In transaction advisory we are seeing the term 'SAFE' come up more and more. Company founders may have raised or learnt of investment through SAFE notes and want to utilise it for funding rounds locally… and may not be receiving an open welcome to the investment modality. Why? Well, let's strike out the myth first - it is not just because it is not widely used in Bangladesh, but mainly because 'SAFE' instruments are not afforded the safety of being recognised in the relevant companies and securities laws of Bangladesh and therefore falls squarely into the category of a contract, which brings with it the concerns of enforcement.
The goal of this article is to explore what 'SAFE' instruments are and how/what can be done to make it an instrument of choice in our country for early-stage companies.

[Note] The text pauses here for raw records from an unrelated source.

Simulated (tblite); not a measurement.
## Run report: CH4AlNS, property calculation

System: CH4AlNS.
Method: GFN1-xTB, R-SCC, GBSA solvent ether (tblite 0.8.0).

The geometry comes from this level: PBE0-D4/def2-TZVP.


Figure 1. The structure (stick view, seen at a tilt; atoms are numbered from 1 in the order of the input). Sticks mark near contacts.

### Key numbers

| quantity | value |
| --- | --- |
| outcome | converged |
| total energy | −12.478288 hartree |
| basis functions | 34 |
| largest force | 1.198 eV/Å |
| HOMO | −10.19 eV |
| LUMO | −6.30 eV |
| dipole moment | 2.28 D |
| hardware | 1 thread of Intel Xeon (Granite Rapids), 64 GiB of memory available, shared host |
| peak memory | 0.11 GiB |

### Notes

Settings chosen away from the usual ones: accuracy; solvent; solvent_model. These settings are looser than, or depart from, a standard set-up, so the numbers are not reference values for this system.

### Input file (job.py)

A Simple Agreement for Future Equity ("SAFE") is an instrument developed by Y Combinator in 2013 for equity financing, which has been adopted widely across jurisdictions (and recently in the Asian regions). SAFEs have come to be considered a potentially transformative tool addressing the gap of 'financing and funding' which is often the major challenge to growth for early-stage companies. The terms and conditions of SAFE agreements determine the relationship between the company and investor regarding equity rights for triggering liquidity events, allowing the parties to delay valuation while providing access to capital. SAFE agreements are meant to convert into company shares when new investors do priced rounds in future, and so there is no impact on the share capital of the company unless the investor receives the shares against her investment.
Why so popular? Initial stages of a company is usually defined by a lack of assets and cash flow, which makes it difficult to arrive at an accurate valuation. SAFEs solve two problems: (1) the valuation conundrum of an early-stage company and (2) time and costs of preparing elaborate investment documents. A SAFE postpones the valuation question so the investor can proceed even if the founder and investor have very different ideas about what the company is worth. This gives the company the advantage of access to immediate funding without locking in a share price. Also, a SAFE is meant to be a short standard document that can be prepared easily and inexpensively.
How does funding work with a SAFE? A SAFE is a cash investment now in exchange for a contract that gives the investor the right to convert the investment into future equity. A SAFE is not a loan: there is no interest rate, no payments and (generally) no maturity date. A SAFE is not equity in the sense that it is not common or preferred shares and does not give any voting rights or other equity rights under our local laws.
Critical Clauses in SAFEs. Aiming to be a simple document, a SAFE instrument typically addresses a handful of critical terms which are integral to such instruments, these being:
i. Discounts/Discount Rate : A SAFE investor is entitled to a percentage discount for the next round of equity financing. A discount rate gives the SAFE investor a discount off what future investors pay for equity at the time of the triggering event.
ii. Valuation Cap : The investor obtains a more favourable price per share in the future by setting a maximum convertible price. A valuation cap has a two-fold advantage: (a) it protects an investor from losing value due to dilution, while (b) limiting the price the investor pays for the company shares.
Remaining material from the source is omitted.